[tdwg-content] Background for the Individual class proposal. 2. Classes and types
Steve Baskauf
steve.baskauf at vanderbilt.edu
Sat Nov 13 17:23:54 CET 2010
I'm going to start this post with two comments about RDF. I think some
people think they have a phobia of RDF (I know that I did at first).
What I really think is that they have a phobia of RDF represented as XML
or RDF represented in N3 notation. This point has been made before: RDF
is a system for describing properties of and relationships among
resources (i.e. things that can be assigned identifiers) but it does not
have only one particular way that these properties and relationships
must be specified. It is perfectly correct to represent RDF entirely in
pictures (i.e. as an RDF "graph", see http://www.w3.org/TR/rdf-primer/
and ignore all of the text - just look at the figures). RDF graph
notation wouldn't be of much use to a computer, but that graph could
easily be translated into one of the other notations (XML or N3) and
then a computer would understand it perfectly. Since RDF is something
that is specifically designed to represent relationships among classes
of resources, it is the perfect thing to clearly lay out what we mean
when we have a discussion of the sort that we are having here. One of
the reasons why I am so keen to make diagrams of the sort I posted in
the first message in this series is because once you have the diagram,
it is a relatively simple matter to change the shapes of the boxes and
add arrows instead of triangles or lines with crow's feet and voila! you
have an RDF graph. It then becomes an academic exercise to have an RDF
model in XML or whatever format you like. I am of the opinion that we
are actually pretty close to a consensus about what the diagram should
be, which means that we are also pretty close to a simple RDF model for
Darwin Core.
The other comment about RDF is that we need to work out a basic model
now. Partly this is because there are already several people who have
been contributing to this discussion who are already writing RDF or who
intend to do so in the near future. If we have any delusions about
doing even the most simple kind of machine reasoning in the future, we
all need to be using the same basic diagram (i.e. model). The other
reason why we need to work this out now is that if we don't, we will
impede the process of utilizing GUIDs/Persistent Identifiers. The draft
TDWG GUID Applicability Statement
(http://www.tdwg.org/stdtrack/article/download/150/51 recommendation 10)

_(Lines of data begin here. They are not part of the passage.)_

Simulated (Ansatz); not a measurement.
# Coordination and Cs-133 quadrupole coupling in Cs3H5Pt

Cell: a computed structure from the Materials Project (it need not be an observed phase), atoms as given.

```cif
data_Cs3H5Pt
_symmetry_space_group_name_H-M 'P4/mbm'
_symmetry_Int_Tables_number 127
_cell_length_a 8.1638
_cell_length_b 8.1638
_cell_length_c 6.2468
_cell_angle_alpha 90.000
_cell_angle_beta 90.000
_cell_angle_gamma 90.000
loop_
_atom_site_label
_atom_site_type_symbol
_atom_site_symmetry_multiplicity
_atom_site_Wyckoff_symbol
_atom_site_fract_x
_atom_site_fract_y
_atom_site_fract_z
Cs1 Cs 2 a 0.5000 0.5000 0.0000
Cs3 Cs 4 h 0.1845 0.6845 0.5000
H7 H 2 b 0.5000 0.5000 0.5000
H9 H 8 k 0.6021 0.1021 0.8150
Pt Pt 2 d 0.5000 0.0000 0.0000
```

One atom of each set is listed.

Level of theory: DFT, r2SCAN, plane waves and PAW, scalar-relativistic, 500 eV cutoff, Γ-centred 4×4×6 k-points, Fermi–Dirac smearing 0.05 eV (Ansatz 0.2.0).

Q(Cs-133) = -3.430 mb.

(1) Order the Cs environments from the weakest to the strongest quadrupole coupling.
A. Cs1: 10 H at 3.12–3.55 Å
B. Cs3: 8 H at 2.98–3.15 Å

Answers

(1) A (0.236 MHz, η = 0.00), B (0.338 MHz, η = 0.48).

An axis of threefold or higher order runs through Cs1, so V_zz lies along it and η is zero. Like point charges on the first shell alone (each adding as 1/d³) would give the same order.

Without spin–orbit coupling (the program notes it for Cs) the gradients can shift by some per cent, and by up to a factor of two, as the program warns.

says clearly that a proper GUID should be able to be dereferenced to
provide an RDF/XML representation (did I use "dereferenced" right,
Bob?). If we don't agree on how to represent the classes of resources
that are of interest to the DwC community in RDF then we are setting up
the situation where TDWG makes a recommendation (on how GUIDs are
implemented) that is impossible for people to follow. I believe that it
is best to settle on a basic model now rather than at an indefinite
point in the future for this reason.
Having given this rationale, I'm going to talk about how we look at
classes and types in Darwin Core and how the need for an RDF
representation of DwC should influence our view on this topic. In
Darwin Core as it stands (see the "Audience" section of
http://rs.tdwg.org/dwc/terms/index.htm), classes are simply categories
that group terms that describe instances of the class. The description
specifically states that the terms are intended to be properties of the
class (i.e. properties of instances of the class). When DwC terms are
used as column headings in a database table, there isn't any "rule" that
say that one must specify the type of thing to which that term applies.
On the other hand, I think that it is considered a Bad Thing in RDF to
apply properties to a resource having an unspecified type. It's not
impossible to do so, but specifying the rdf:type of a resource is one of
the most fundamental things that one does in creating a description of
the resource. This is recognized in the TDWG GUID Applicability
Statement (recommendation 11) which says that objects identified by
GUIDs should be typed using a well-known vocabulary. One "well-known
vocabulary" is the Darwin Core Type Vocabulary
(http://rs.tdwg.org/dwc/terms/type-vocabulary/index.htm). There isn't
any formal relationship between the Darwin Core classes in the dwc:
(http://rs.tdwg.org/dwc/terms/) namespace and the types in the dwctype:
(http://rs.tdwg.org/dwc/dwctype/) namespace. We could use the dwctypes
to describe resources that we want to say are instances of dwc: classes
(and meet the GUID guidelines), but that would raise problems that I
will get into later. The point is that as Darwin Core is currently set
up, there isn't a formal relationship between the dwc: classes that are
used to group the terms and the dwctype: types that could be used to
rdf:type them. As it is described, the dwctype vocabulary is simply
stated to be used as values for basisOfRecord and as I pointed out in
the previous post, basisOfRecord only really works when Occurrences are
limited to having a single token.
In RDF, the relationship between classes and types is different from the
way it currently stands in Darwin Core. RDF classes and types are tied
together by definition
(http://www.w3.org/TR/2004/REC-rdf-schema-20040210/#ch_type). If you
assert that a resource has an rdf:type of X, you are simultaneously
asserting that the resource is an instance of class X. The relationship
between a class in RDF and the declaration of rdf:type is so entwined
that naming a XML container element by the class of the resource is an
instance is identical to an explicit declaration of type. The following
two examples produce exactly the same result if you paste them into an
RDF validator like http://www.w3.org/RDF/Validator/ :
<rdf:RDF xmlns:rdf="http://www.w3.org/1999/02/22-rdf-syntax-ns#">
<rdf:Description
rdf:about="http://bioimages.vanderbilt.edu/baskauf/10692#occ">
<rdf:type rdf:resource="http://rs.tdwg.org/dwc/terms/Occurrence"/>
</rdf:Description>
</rdf:RDF>
<rdf:RDF xmlns:rdf="http://www.w3.org/1999/02/22-rdf-syntax-ns#"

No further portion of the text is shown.